One of the side effects of being a voracious reader involves hunting down earlier works by authors we love and admire. It took some effort to find this 1988 novel, but it proved to be a worthwhile endeavor.
Michel Tournier was born in Paris, and he studied philosophy at the Sorbonne and at the University of Tübingen. He wished to teach but failed to pass the French civil service exam. He joined Radio France as a journalist and translator and hosted The French Cultural Hour. In 1954 he began to write for Le Monde and Le Figaro. From 1958 to 1968, he was the chief editor of Plon, a French publishing house. In 1967 he published his first novel, which was awarded the Grand Prix du roman de l'Académie française. The Ogre, his second novel, was my introduction to Tournier. A friend, who also admires Tournier, told me The Golden Droplet surpassed Ogre for sheer power of the prose, comic touches, and a level of profound insight. The hunt was on. Thanks to on-line book searches, I found a copy.
The Golden Droplet tells the story of Idris, a Berber sheep herder who lives at the Tabelbala Oasis in Algeria. One day, a blond woman stops and asks to take his picture. She promises to send it to him when she gets home to Paris, France. The village only had one photo at the time – that of a hero of the French Army in World War II. Idris saw this photo as an opportunity to raise his status in the remote desert community.
Months passed, but no photo arrived. Faced with marrying a woman he did not love, Idris sets out on a picaresque journey to find the blond woman and retrieve his photo. Idris starts out walking, then after a series of hitchhiking adventures, finds himself in La Goutte D’or [The Golden Droplet], which is the name of the Arab slums inhabited by immigrants from North Africa.
Tournier has embedded subtle humor in his prose. For example, Tournier writes, “Idris remembered the glass-fronted cabinets of the museum in Beni-Abbès; they were shop windows in miniature, But … a shop window worthy of the name is sealed off by a partition. It forms a closed area, at the same time totally exposed to the gaze and inaccessible to the hands, impenetrable and yet without secrets, a world you may only touch with your eyes but which is nevertheless real, in a way illusory like the world of photography or television. A fragile, provocative safe, a shop window is just asking to be broken into” (144).

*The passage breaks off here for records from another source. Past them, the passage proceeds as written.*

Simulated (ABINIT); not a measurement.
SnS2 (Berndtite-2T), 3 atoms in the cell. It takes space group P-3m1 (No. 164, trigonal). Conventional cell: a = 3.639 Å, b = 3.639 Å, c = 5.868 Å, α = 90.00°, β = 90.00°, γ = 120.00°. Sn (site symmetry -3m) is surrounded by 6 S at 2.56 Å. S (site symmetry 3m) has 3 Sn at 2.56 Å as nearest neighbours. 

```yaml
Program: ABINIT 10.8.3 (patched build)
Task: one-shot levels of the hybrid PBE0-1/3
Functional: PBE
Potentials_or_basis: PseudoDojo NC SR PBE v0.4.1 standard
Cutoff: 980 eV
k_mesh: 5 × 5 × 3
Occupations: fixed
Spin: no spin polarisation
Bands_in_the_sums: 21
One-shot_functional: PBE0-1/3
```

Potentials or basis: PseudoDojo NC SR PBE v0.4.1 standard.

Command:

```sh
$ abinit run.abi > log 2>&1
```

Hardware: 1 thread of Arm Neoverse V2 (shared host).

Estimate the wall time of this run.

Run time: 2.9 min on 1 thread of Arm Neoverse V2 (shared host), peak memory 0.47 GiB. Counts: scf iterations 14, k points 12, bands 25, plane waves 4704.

If the novel has any faults it involves quite a few Berber words without translation. A few could be worked out from context, Google provided the definition of a few more, but the majority eluded me. After about 50 pages of this, I began to mark the words only for later research. After another 50 pages, I stopped even that, as I slid into this story’s absorbing prose, and these mysterious words became ornaments I actually enjoyed.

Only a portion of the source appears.